TUNING FOR ALL FLASH DEPLOYMENTS
Ceph Tuning and Best Practices for All Flash Intel® Xeon® Servers
Last updated: January 2017
TABLE OF CONTENTS
- Introduction
- Ceph Storage Hardware Guidelines
- Intel Tuning and Optimization Recommendations for Ceph
- Appendix
- Sample Ceph.conf
- Sample sysctl.conf
- All-NVMe Ceph Cluster Tuning for MySQL workload
- Sample Ceph Vendor Solutions
INTRODUCTION
Ceph is a scalable, open source, software-defined storage offering that runs on commodity hardware. Ceph has been developed from the ground up to deliver object, block, and file system storage in a single software platform that is self-managing, self-healing and has no single point of failure. Because of its highly scalable, software defined storage architecture, can be a powerful storage solution to consider.
This document covers Ceph tuning guidelines specifically for all flash deployments based on extensive testing by Intel with a variety of system, operating system and Ceph optimizations to achieve highest possible performance for servers with Intel® Xeon® processors and Intel® Solid State Drive Data Center (Intel® SSD DC) Series. Details of OEM system SKUs and Ceph reference architectures for targeted use-cases can be found on ceph.com web-site.

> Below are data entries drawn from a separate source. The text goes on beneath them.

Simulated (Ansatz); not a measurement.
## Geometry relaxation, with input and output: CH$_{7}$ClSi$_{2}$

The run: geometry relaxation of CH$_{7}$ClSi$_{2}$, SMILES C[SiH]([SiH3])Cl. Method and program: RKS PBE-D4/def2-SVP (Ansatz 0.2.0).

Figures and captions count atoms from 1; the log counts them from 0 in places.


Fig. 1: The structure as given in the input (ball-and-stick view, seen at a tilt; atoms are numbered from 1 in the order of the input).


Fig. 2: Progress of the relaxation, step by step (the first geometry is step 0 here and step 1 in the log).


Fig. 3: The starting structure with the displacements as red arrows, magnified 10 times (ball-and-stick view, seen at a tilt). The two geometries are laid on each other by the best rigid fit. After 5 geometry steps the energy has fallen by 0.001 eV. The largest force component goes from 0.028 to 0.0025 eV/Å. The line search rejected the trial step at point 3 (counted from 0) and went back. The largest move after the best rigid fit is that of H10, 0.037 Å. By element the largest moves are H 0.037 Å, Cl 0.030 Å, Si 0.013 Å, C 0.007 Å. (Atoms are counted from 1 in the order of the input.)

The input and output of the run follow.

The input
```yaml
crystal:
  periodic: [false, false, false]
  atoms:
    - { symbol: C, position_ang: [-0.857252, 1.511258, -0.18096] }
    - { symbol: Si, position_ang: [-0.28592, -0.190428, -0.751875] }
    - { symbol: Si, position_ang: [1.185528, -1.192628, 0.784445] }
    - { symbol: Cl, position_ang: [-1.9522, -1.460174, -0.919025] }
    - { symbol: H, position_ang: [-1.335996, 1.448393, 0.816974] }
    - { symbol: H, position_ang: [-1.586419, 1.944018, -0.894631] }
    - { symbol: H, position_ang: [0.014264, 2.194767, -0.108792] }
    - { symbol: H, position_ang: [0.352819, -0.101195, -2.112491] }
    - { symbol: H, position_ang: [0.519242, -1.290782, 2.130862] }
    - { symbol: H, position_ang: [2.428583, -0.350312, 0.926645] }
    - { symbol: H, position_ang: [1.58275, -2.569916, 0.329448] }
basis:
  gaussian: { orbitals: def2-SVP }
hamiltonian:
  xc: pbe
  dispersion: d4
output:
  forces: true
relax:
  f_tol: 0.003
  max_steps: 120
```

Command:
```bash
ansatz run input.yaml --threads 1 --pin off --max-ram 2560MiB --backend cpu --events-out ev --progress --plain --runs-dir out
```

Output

CEPH STORAGE HARDWARE GUIDELINES
- Standard configuration is ideally suited for throughput oriented workloads (e.g., analytics, DVR). Intel® SSD Data Center P3700 series is recommended to achieve best possible performance while balancing the cost.
CPU Intel® Xeon® CPU E5-2650v4 or higher Memory Minimum of 64 GB NIC 10GbE Disks 1x 1.6TB P3700 + 12 x 4TB HDDs (1:12 ratio) / P3700 as Journal and caching Caching software Intel Cache Acceleration Software for read caching, option: Intel® Rapid Storage Technology enterprise/MD4.3
- TCO optimized configuration provides best possible performance for performance centric workloads (e.g., database) while achieving the TCO with a mix of SATA SSDs and NVMe SSDs.
CPU Intel® Xeon® CPU E5-2690v4 or higher Memory 128 GB or higher NIC Dual 10GbE Disks 1x 800GB P3700 + 4x S3510 1.6TB
- IOPS optimized configuration provides best performance for workloads that demand low latency using all NVMe SSD configuration.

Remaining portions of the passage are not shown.